I have been asked to reflect on the significance of the range of new visions of global public order now circulating in the United States, and to consider, in particular, what has happened to the liberal consensus of twenty years ago. There are, of course, many directions that a response might take. One could question whether there really was a liberal consensus twenty years ago and, if there was a seeming consensus, what underlying concerns and tensions it attempted to mediate. One could focus on political science, economics, history, critical theory, postcolonial theory, or feminist theory and discuss how one or all of those has played a role in various challenges to liberal legal internationalism inside the United States. One could attempt to understand liberal legal internationalism in relationship to U.S. foreign relations and question the extent to which it emerged and coalesced around a particular view of the United States’ role in the global order. One might consider what, if any, causal relationship exists between the dissolution of the apparent consensus and the rise of what many consider to be a new American exceptionalism. And one might even consider whether liberal legal internationalism has unwittingly participated in constructing a new American exceptionalism.
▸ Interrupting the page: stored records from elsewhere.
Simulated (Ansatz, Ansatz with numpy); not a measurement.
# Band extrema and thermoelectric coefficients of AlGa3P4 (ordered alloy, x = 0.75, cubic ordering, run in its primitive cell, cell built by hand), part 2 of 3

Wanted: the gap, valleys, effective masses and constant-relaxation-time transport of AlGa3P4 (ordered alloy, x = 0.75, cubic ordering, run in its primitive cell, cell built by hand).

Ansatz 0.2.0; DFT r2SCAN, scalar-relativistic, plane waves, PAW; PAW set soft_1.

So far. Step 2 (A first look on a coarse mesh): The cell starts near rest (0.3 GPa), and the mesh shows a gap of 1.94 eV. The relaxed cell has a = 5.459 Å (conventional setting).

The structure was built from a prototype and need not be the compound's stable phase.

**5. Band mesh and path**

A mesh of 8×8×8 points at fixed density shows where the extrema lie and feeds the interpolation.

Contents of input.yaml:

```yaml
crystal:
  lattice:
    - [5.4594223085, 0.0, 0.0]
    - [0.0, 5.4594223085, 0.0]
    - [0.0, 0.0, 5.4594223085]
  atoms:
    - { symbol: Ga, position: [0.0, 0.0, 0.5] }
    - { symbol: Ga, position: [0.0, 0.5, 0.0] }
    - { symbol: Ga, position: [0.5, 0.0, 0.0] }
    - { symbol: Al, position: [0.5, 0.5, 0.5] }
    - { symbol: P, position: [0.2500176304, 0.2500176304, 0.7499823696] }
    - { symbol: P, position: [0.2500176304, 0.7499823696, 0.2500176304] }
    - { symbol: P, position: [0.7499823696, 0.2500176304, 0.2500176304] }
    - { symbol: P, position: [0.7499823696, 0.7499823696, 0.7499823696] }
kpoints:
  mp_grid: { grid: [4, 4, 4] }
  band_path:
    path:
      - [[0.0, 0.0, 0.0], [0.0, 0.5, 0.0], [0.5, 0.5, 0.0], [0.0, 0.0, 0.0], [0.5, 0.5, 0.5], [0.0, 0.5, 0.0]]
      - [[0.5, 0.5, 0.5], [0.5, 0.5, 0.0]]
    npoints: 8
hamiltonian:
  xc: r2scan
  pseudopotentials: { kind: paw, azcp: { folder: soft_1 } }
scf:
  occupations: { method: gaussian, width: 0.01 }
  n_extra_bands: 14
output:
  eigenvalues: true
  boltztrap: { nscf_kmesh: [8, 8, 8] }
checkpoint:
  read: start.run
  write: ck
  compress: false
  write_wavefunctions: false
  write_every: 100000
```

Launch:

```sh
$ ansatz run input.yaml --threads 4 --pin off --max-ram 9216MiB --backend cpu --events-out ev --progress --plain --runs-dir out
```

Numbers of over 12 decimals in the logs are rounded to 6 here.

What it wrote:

I will not explore all of these questions here. Yet I will attempt to touch upon many of them through the consideration of a couple of recent examples of the Bush administration’s deployment of international legal rhetoric and process to protect women’s rights, and by examining the various critiques they have and have not engendered. In particular, I will look at the Bush administration’s intervention in Afghanistan and its support of international efforts to end sex trafficking.

I have chosen these case studies to understand contemporary views of international law within the United Sates for a variety of reasons. Since September 11, it seems that almost every international legal scholar in the United States has felt the need to write something about the war on terrorism, often specifically challenging or defending U.S. responses to September 11. As a result, it is more difficult today than it has been for some time to separate visions of public order circulating within the United States from visions of public order about the United States. Moreover, with the rise of a real right within the discipline of international law in the United States over the past decade and its manifestation in at least some of the Bush administration’s interpretations of international law, proponents and even designers of parts of the war against Iraq and the war on terrorism have effectively participated in and even altered the terms of much of the debate within the international legal academy. While liberal internationalists often contend that the Bush administration opposes international law, I would suggest instead that the administration is in many instances pursuing a vision of international law that does not accord with the liberal internationalist version that has dominated the past few decades. That is, the administration is often promoting a classical view of international law that is based on sovereign consent, at least on the sovereign consent of the United States.

The case studies suggest, however, that the Bush administration policies also contain a liberal internationalist streak. With regard to Afghanistan, the administration has appealed to liberal internationalist and feminist rhetoric about respecting human rights. In the context of trafficking, it has appealed to a liberal internationalist process that favors international cooperation. Thus, by offering examples where the United States claims to be protecting international human rights and even does so through a rhetorical, and in one instance procedural, commitment to international cooperation, these case studies question the characterization of U.S. foreign policy as an example of American exceptionalism. In addition, they show how the assertion of acting in the name of international human rights, particularly women’s rights, serves to silence much of the opposition that the substantive positions themselves might otherwise invoke.